3. SE coilover shock bodies, eyelets, spring seats, and adjuster nuts are machined from aircraft-quality aluminum. After assembly they are dyno tested at every extension/rebound speed to ensure proper valve seating and durability.

5. This is a pair of double-adjustable SE coilover shock absorbers. On the top shock the compression adjustment can be seen, on the opposite side of the bottom example is the rebound adjustment.

7. The springs are retained at the top of the shock bodies by a spring seat that slips over the shaft and registers in the upper eyelet. Note the rubber bumpstop (arrow) that prevents damage if the shock bottoms out.

9. The spring seat bearings are made up of a top and bottom thrust washer with a bearing assembly in-between. When making spring adjustments the vehicle should be jacked up to reduce the load on the springs and adjusters.

10. Here is the assembled coilover ready for installation. Note both the compression and rebound knobs can be seen and the spring preload is in the middle of the adjuster’s travel.

11. The Ford’s rear suspension is typical of many ’50s and ’60s cars, a pair of semi-elliptical leaf springs and tube shocks. The springs not only support the body, they locate the rearend front to back and side to side.

12. In this case the rear suspension was updated with AME four-bars and a new SE 9-inch Ford axle housing. The fronts of the four-bars attach to a new crossmember that was fabricated and installed.

14. A popular method of accurately locating the rearend housing is with an AME Watts link. The “rocker” in the center of the housing is attached by links to each framerail.

16. With the rearend housing centered side to side, centered in the fender openings at the correct ride height relative to the frame it was secured with braces and vise grips. Here the lower coilover mounts on the axle housing with three mounting holes can be seen (arrows).

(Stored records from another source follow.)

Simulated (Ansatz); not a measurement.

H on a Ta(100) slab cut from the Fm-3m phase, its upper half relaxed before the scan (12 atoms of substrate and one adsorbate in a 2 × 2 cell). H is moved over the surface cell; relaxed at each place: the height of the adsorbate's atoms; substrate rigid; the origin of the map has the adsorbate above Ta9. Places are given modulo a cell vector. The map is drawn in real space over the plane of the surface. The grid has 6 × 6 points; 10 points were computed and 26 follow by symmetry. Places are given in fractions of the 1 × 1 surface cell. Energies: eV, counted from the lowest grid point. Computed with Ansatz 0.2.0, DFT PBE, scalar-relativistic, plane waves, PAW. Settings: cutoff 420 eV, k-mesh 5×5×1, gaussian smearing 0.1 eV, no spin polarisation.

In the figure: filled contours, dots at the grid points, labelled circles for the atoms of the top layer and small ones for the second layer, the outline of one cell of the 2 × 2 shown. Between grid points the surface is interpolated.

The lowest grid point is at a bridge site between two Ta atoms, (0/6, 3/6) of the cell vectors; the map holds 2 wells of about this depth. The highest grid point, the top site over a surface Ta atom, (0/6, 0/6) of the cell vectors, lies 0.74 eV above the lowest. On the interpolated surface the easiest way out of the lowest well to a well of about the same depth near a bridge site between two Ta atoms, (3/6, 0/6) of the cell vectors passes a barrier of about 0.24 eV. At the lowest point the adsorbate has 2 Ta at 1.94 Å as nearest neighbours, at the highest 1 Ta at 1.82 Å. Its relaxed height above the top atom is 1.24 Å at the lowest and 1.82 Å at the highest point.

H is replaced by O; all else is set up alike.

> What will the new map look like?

18. With the stock crossmember removed, Colin determined the location for a replacement that the coilovers would attach to.

20. To enable the angle of the coilovers to be adjusted the upper mounts have three locating holes. For mounting options Strange offers high misalignment shock bushings as well as spherical bearings.

22. When the coilover angle is increased the effectiveness of the spring decreases, meaning a stronger spring is required to support the same amount of weight.